Pain au Levain from Della Fattoria Bread, by Kathleen Weber
November 10, 2015
My brother, Glenn, bought me a surprise present: A copy of Kathleen Weber's bread cookbook. When I called to thank him, he revealed his motive. He thought I'd like it. We Snyder kids do that sort of thing for each other.
I have had the considerable pleasure of sampling Della Fattoria's breads both at the San Francisco Ferry Building Farmer's Market, where they come with breads and pastries on Saturdays, and also at their cafe in Petaluma, California. They make good stuff. But I believe I first heard of that bakery quite a few years before. It was the “Small Artisan Bakery” featured in Maggie Glezer's Artisan Baking, an award winning book published in 2000.
Weber's book was published in 2014, and it is interesting to compare her methods and how they changed in the interval since she was interviewed by Ms. Glezer. Notably, she began using an autoyse step. She reduced the speed and duration of her mechanical mixing. And she added stretch and folds during bulk fermentation. All three of these changes reflect trends in Artisan baking nationally. All would be expected to enhance the flavor of the product.

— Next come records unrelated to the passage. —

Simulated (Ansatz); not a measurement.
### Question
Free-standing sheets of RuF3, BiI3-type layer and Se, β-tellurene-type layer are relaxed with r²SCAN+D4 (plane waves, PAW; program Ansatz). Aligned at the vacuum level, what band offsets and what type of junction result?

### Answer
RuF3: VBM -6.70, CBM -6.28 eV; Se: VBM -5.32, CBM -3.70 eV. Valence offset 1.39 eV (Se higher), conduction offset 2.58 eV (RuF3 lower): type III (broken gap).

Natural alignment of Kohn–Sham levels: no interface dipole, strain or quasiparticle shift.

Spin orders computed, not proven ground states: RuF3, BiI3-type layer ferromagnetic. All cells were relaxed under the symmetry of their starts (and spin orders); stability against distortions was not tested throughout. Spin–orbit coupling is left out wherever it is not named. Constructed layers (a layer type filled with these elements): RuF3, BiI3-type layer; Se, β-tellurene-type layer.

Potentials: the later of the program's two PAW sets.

Since I am on the subject of Weber's methods in general, her other remarkable idiosyncrasy is that she includes her firm levain in her autolyse, withholding only the salt. And one trend she does not follow (unfortunately, in my opinion) is to not use baker's math in presenting for formulas.
Pain au Levain
Weber's Pain au levain dough is the base for several variations, recipes for which are given in the book. These include a “Potato Levain,” a “Walnut Levain,” a “Sausage-Sage Levain” and other equally tempting breads. For a first bake from this book, I selected the Pain au Levain without any of the additions.
Weber uses a firm levain. She gives clear instructions for making it from scratch. Her mature levain is a 50% hydration mix of 90% All Purpose flour and 10% Whole Wheat flour. She feeds her levain with 23% mature starter. My own customary firm starter isn't very different from this, and that is what I used to feed the levain.
Medium Rye meal+
+ Weber calls for pumpernickel flour. I have some, but I have some older rye meal that I thought would work well, and it needed using.
Mature firm starter
Disperse the firm starter in the warm water.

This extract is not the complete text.